Rose: What prompted you to read the books or play the games?

Grochowski: Mostly because I got a huge archive of ebooks from a friend and read the “Witcher”1From 1986, later included in The Last Wish story out of curiosity. At this point, I had already seen the “Hexer”2 A Polish-language adaptation of “The Witcher” (Hexer is an alternative translation of “Witcher”), panned by critics and audiences alike in its homeland. movie, which I did not understand a thing from, and heard a lot about the Saga already. At this time, the hype for Sapkowski in Poland had already been growing, and it was hard not to hear about it. The game I picked up eagerly in 2008, as soon as it was released, because I was already hooked by the books. And supporting a Polish video game studio seemed the right thing to do – the Polish video game industry was not too big back then.

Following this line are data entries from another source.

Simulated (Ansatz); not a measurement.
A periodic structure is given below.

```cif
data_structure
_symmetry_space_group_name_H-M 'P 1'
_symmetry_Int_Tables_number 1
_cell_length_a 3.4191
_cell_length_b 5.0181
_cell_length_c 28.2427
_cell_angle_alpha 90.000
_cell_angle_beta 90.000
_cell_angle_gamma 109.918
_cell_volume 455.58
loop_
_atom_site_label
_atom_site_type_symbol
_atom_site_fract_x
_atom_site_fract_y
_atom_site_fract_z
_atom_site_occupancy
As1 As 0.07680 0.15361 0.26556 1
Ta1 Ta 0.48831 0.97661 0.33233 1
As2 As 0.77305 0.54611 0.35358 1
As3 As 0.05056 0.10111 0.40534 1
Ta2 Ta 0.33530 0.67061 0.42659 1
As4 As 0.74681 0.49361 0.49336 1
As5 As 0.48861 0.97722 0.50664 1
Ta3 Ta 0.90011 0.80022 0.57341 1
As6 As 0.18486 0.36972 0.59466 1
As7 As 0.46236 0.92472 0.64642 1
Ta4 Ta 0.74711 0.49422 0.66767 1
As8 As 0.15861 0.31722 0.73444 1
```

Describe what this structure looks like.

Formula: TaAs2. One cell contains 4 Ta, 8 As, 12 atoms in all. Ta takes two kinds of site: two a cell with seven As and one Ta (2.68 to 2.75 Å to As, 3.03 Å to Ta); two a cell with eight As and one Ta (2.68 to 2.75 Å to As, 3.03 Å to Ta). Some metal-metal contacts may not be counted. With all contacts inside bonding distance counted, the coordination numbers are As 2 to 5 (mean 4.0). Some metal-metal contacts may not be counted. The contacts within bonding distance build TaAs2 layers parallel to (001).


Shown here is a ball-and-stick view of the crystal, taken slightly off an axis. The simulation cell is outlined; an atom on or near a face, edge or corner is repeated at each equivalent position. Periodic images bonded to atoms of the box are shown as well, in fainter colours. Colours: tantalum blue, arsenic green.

Rose: The Hexer is a bit infamous for being a poor adaptation, correct? I heard reviews in Poland were bad.

Grochowski: “A bit” is an understatement. The movie was so horrible that it single-handedly killed any hope for fantasy cinema in Poland, and its cultural impact is felt to this day in more ways than you can imagine. The series was a little better, but it was released a year after the movie, and the damage had been done already. If you want to know more (and spare yourself the trouble of watching it), I can elaborate.

Rose: Let’s come back to that later, because I wanted to ask you about the new adaptation. Naturally I suspect there’s mixed feelings in Poland about an American adaptation. What has the fan response been like so far to production news about the show?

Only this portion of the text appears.